3 Romanian Dishes Foreigners Dislike

    3 Romanian Dishes Foreigners Dislike

    Let’s put things into perspective. When it comes to food, we each have very different preferences. Even within the same culture or the same family, tastes are very different. There are some universally liked foods like pizza, french fries, or pasta. But even for those, there are as many haters as there are lovers. There are only a handful of cuisines that cross the cultural borders with ease.  Most of the others remain a ‘delicacy‘ mainly for those who grew up with them. Surely, you can argue that taste can be developed. The more you learn to like some foods, the more open you become to new ones. But not all of us are ready to become food ‘connoisseurs.

    I can’t help but smiling when I remember my first Burmese food experience. I had to invoke a severe stomach pain to get by without taking the second bite. I’ll never forget the sadness and disappointment of our host, who had spent her entire day preparing that dinner for us. But I experienced the other side of the coin as well, when I tried to impress my American guests with some traditional Romanian dishes. Thanks God for some cold cuts that saved the evening!

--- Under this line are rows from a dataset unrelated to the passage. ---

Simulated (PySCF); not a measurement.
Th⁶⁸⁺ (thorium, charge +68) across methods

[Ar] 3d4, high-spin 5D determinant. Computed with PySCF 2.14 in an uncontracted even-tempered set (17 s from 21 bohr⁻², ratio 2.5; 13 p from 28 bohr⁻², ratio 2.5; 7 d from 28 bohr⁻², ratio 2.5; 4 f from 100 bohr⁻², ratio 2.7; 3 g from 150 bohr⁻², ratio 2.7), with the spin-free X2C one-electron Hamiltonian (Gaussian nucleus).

    A good cook can make almost any food taste great. But that doesn’t mean that everybody will enjoy it. Here are three dishes Romanians die for, but most foreigners dislike:

    salate de beuf
    Beef Salad (Salate ‘de beuf’)

    Beef Salad (Salata ‘de beuf’) is the most traditional food in Romania for all holidays. It is usually served as a starter, but it can also be a meal on its own. You may not see this on the restaurants’ menus in Romania because preparation is a bit tedious, but you will surely find it in most households around Christmas and Easter. The ingredients are: fine chopped meat, potatoes, celery root, parsley root, carrots and pickles. The meet (it can be beef, turkey, or chicken) has to be boiled until it becomes very tender. The vegetables need to be boiled too, but not overdone. The ingredients are mixed together into a bowl with mayo and mustard (I use mustard with horseradish to give it a little spice). The mixture is then placed on a platter and shaped like a dome, then covered with a very thin layer of mayo and decorated with olive and parsley leaves.

     

    Piftie
    Aspic with turkey and eggs (Piftie)

    Aspic with Chicken/Beef/Pork and Eggs (Piftie) is another traditional food popular around Christmas and New Year. Aspic is a dish in which ingredients are set into a gelatin made from a meat stock or consommé. Nearly any type of meat can be used to make the gelatin: pork, beef, veal, chicken, turkey. It is usually served as an appetizer, although it can be served as a main dish. The recipe calls for cow/pork feet that need to be boiled for a very long time (4-5 hours). The meat can be added a little later, but it needs to be cooked until it begins to separate from the bone by itself. Then the bones are removed and vegetables and spices are added (usually pepper, bay leaves, onion, carrots, celery). The meat stock is filtered and the meat and stock are poured into shallow bowls. Garlic is added, as well as thin slices of carrots and eggs. It is left to sit in a cold spot, such as a fridge or outside if the weather is cold enough. It coagulates into jelly and can be cut into slices.

     

    vinete

    Grilled Eggplant Salad (Salata de Vinete) is my favorite Romanian dish. It has a soft and creamy texture that makes it quite addictive. It is a spread usually served on flatbed, as an appetizer. In Romania this is a seasonal dish, prepared mainly in summer time, when you can find fresh eggplants on the market. But some people would preserve the grilled eggplants and make the salad in other seasons as well. It is very easy to prepare. The eggplants need to be grilled on the barbecue (10-12 min. on each side) until the peel gets slightly burned and the flesh is soft. The eggplants need to be poke it with a fork before cooking, to let the steam out. When they are done they need to be pilled and laid flat to drain (approx. 12 hrs), then chopped finely with a sharp knife and mixed with onion (chopped), salt, and a spoon of mayonnaise. You can add 3-4 spoons of olive oil a bit at a time, mixing with a wooden spoon.

    These dishes –very tasty in my opinion– are widely enjoyed by Romanians everywhere, but they just don’t cut the mustard in many other places. I, personally, didn’t have much success with them in California.